Despite billions of viewers watching the FIFA World Cup and the Champion’s League, the most popular annual sports event globally, soccer has still not caught on as prominently in the US.
As we know it today, soccer can be traced back to many ancient civilizations, like the Chinese, Greeks, Romans, and Central Americas. In the 19th century, the Brits transitioned the game to the way it’s played today. By far the most popular sport in the world, soccer has not become mainstream in the US. However, viewership figures of the MLS season increase with each passing season, raising hopes for the future.
Statistics from 2018/2019 show that the game is gaining popularity among younger people. One of the reasons for this is soccer programs implemented in high schools.
What else needs to happen for the game to become more mainstream?

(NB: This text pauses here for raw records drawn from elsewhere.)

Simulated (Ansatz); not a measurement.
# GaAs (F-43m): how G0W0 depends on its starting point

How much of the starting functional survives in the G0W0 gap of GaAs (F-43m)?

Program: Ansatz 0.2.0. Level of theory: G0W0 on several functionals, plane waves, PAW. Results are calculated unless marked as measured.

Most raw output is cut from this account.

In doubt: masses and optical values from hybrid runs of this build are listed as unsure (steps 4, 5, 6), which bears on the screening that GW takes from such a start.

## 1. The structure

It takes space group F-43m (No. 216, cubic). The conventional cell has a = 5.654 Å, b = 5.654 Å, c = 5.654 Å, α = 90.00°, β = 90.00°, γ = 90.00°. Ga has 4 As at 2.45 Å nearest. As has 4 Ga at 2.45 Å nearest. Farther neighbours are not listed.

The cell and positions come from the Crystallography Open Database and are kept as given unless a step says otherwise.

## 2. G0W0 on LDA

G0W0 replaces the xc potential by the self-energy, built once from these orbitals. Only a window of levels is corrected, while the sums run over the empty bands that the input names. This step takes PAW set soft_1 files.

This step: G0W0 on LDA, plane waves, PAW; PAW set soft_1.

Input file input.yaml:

Challenges of Promoting the Game
Americans are a sports-loving nation, but there appears to be one fundamental barrier to why they have not embraced soccer: culture. According to market research conducted by Hall & Partners, Americans find other sports more relevant and don’t feel passionate about any team. They also cited that games are slow, and they don’t know any of the big-name players.
Fans follow sports for many reasons, but above all, it gives them a sense of identity and belonging. Therefore, then engagement and demand for soccer can be driven with a few changes.
1. Soccer needs to be accessible to the right people
The two main groups of people who watch soccer in the US are the Hispanics and an increasing number of young people.
The younger generation is interested in the global appeal of soccer and its dedicated and diverse fan base. Their love of technology makes it easier to engage them with the right content at music events, social media, etc., making soccer a relevant part of youth culture.
Soccer is already a huge part of Hispanic culture. Predictions are that they will be 30% of the population by 2050. Unfortunately, coverage of their favorite soccer leagues and tournaments is often unaffordable, and there are few channels where they can watch high-level soccer without paying a subscription. Even though OPT streaming services are available, many aren’t aware they don’t need multiple subscriptions to watch their favorite tournaments. Language is also a barrier, and Spanish-language commentary may help to solve this.
2. Differentiate soccer
There are many sports ingrained in the American culture, and soccer needs to find a way to stand out. Since it’s essential to target youth, brands are the way to draw them in. Soccer needs to relate to relevant causes that young people care about. Tech can also offer better ways to interact with the game, whether they are watching or playing. Better online and console games focused on soccer products will help increase the game’s relevance.
3. Create a buzz
Passion toward a sport results from fans making a team part of their identity. Creating a buzz through targeted advertising about a team or event will grow the organic fan base.
Almost all Americans have a country of origin they feel connected with, and where soccer is a prevalent sport. Therefore, it is easy to target them with a sense of belonging to the sport. One way to do this is by making national leagues more available for them to follow.
4. Soccer exposure
In most countries, exposure to soccer begins at the neighborhood level, with children playing on the streets or have free access to soccer pitches. Unfortunately, in America, children can only be exposed through expensive clubs. Not to mention travel fees when they reach the upper levels. The opportunities to play on the streets are essential to get them to love the game and influence their playing style.
5. Soccer celebrities are powerful
In the US, many soccer fans follow individual players rather than teams. The players are the best assets the game has. As the 2021 soccer season gets underway, advertising needs to focus on the players to increase engagement where it counts.
6. Marketing of the leading soccer events
While the major events on the soccer calendar are televised, people are often not aware of them or their importance. Capitalizing on the passion evoked by events like the Premier League, FIFA World Cup, the Champions League, and Copa America requires awareness with better marketing. One great opportunity to raise awareness is with the upcoming 2026 World Cup to be co-hosted by the U.S., Canada, and Mexico.
Partnerships with teams in other countries are an idea first tried by the NYCFC and worth exploring. Their link with Manchester City makes a pool of talent available to them and increases fan interest.
7. Soccer doesn’t excite
For many people, soccer lacks the excitement of other American sports and is very slow. The size of the field also decreases the chances of scoring, and some people feel there are too many players on the field to allow goals to go through.
Ties in the score are unrelated to American sports culture, and extra time is another area they can’t relate to.
Perhaps the answer to competing with faster-paced American sports is how soccer content is presented on TV. If it’s cut to only show the highlights, then it might match the bite-sized content Americans love to consume!